Helper scripts, for... ?

There are some things that becomes a bit much and would benefit from automation, such as using when using kind and rebuilding the images.

installing calico, currently using a bash script with curl/sed/kubectl and assuming a kind k8s cluster
installing tiller

betatim commented 4 years ago

(read below the horizontal line for the two points I want to make, up here for some backstory)

A comment (somewhat from the sidelines because I haven't digested all of the above): in another project I have to start a minishift and deploy to it before I can start development. This is because there are several services that depend on each other and the simplest way to get all of them up and behaving roughly like in prod is minishift + helm deploy. To work on one of the services you have to then use a tool like telepresence to perform "magic" that teleports a local (outside minishift) process into the cluster. Why a local process? Because I want to use my favourite editor to edit code, people want to attach a debugger to the process, writing code+create container+redeploy is too tedious.
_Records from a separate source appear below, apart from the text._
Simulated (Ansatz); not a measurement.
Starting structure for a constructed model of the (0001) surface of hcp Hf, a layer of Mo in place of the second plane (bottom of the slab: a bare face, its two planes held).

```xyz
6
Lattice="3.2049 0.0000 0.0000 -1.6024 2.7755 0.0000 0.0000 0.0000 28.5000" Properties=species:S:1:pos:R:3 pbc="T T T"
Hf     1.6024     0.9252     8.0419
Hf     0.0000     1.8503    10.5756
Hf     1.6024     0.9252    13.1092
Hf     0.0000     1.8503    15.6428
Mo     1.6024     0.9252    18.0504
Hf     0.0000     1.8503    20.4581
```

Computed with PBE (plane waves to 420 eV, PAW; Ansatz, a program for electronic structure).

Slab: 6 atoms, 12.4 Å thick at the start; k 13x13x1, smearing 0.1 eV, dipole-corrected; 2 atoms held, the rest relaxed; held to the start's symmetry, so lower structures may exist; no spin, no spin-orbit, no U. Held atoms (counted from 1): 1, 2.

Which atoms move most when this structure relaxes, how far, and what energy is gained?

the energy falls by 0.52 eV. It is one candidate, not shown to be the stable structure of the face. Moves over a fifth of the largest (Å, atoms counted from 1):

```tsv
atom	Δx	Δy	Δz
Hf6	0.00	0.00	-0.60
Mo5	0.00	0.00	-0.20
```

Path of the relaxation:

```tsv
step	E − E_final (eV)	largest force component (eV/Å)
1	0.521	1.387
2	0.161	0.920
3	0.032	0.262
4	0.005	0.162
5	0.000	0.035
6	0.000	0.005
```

Two things I dislike is: minishift takes ~5 minutes to start and having to use telepresence massively increases developer complexity. This means there are strong disincentives in place to do quick fixes. You start minishift and get a coffee then work. telepresence mostly just works but sometimes it does weird stuff. I have to pay the 5min startup penalty every time I start work because I can't leave stuff setup, ready to go (would need a laptop per project).

The first point for this discussion: we should try and work on keeping the time-to-active-developing as low as possible for repeat developers. It isn't just about complexity/number of steps/automation. To make up a hypothetical scenario:

spend 20min as one time setup cost and 30s setups for the repeat case
spend 5min as one time setup cost and 3min setups for the repeat case

As someone who works on the project frequently I prefer to invest 20min one time so that the more frequent action of starting work takes only 30s.

-> one time costs are fine if they reduce repeat developer cost.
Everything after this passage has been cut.